IMPORTANT NOTE TO SINGLETONS and single parents with little kids: If you crave roast chicken, but don’t have anyone else large or interested to eat it with, one Rock Cornish Game Hen is your answer. It will fit in the toaster oven and is just the right size for one big eater or a parent and child or a single dinner and then cold chicken lunch the next day. More on that soon.
Grilled Cornish Game Hens With Three Different Marinades (Southwest, Criollo, and Greek)
(factor in a day or two of defrosting in the fridge, and 3-8 hours of marinating time)
Each of these marinades will season one Cornish Game Hens or small chicken (1.5-2 lbs)
The birds must be patted dry and split, but it is up to you whether you want the skin on or off. The skin burns rather quickly, so be attentive! I will give you the three marinades first, followed by cooking instructions, which are the same for all.
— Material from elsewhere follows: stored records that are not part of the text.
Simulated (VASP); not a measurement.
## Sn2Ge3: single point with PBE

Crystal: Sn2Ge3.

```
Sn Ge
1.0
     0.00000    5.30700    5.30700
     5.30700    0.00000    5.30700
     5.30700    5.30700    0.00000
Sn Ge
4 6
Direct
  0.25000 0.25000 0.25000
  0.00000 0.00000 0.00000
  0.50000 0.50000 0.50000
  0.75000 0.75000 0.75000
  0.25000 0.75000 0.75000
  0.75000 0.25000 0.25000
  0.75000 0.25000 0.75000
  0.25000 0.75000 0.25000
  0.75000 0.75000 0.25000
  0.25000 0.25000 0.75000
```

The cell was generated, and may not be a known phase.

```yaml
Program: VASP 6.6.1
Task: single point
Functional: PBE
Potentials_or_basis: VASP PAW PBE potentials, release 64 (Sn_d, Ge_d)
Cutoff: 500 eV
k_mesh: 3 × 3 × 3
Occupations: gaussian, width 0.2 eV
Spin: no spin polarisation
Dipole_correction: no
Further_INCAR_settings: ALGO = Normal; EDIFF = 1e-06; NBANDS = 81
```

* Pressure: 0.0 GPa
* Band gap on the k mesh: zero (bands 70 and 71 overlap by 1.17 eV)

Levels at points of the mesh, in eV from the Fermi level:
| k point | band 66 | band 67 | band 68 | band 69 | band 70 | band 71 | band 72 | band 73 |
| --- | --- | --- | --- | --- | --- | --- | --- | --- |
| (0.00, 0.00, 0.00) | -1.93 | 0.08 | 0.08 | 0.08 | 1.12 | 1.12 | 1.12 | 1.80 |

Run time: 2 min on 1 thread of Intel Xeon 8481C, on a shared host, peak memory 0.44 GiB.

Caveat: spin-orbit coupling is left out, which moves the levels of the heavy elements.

Gallinita Criolla (Puerto Rican style seasoning)
2 cloves garlic
1 tsp oregano
½ tsp salt
2 tsp olive oil
In a mortar and pestle, grind all the ingredients except the olive into a paste. Add the olive oil, combine, and season the split bird inside and out, getting under the skin if you are leaving the skin on. Place in Ziploc bag or other sealable refrigerator-safe container for 3-8 hours.
Mesquite Marinade (uses a commercial powder as the base)
2 Tbs McCormick Grill Mates Mesquite Marinade (or similar)
2 Tbs olive oil
1/8 Cup water
Mix all ingredients in a sealable refrigerator safe container. Add hen and season all over, including under the skin. Refrigerate for 3-8 hours
Greek Yogurt Marinade
2 cloves garlic
1 tsp dry oregano or 2 tsp fresh
½ tsp salt
½ Cup yogurt (non-fat is fine; nonfat Greek is really good)
2 tsp lemon or lime juice
1 Tbs honey
In a mortar and pestle grind the garlic, peppercorns, oregano and salt into a paste. In a bowl or cup, add paste to yogurt, juice and honey and mix well. Use the yogurt mix to thoroughly coat the bird, including under the skin. Place in a sealable refrigerator-safe container for 3-8 hours.
Heat grill to 400°F (you may grease the grill with a bit of cooking spray or brush with oil before heating). Lay bird(s) on grill, lower heat to about 350°F (if you can control your grill; otherwise you have to wing it (pun very much intended!) and cover. The idea is that they cook slowly enough to retain tenderness and moisture, but still cook through in 45 minutes or so. Cooking times will really vary depending on your grill. Use a meat thermometer; it should read 165°F when it/they are done.
Do not split the bird, but leave whole. Bake in a 375°F oven for about an hour, basting after 30 minutes. Use a meat thermometer; it should read 165°F when it/they are done.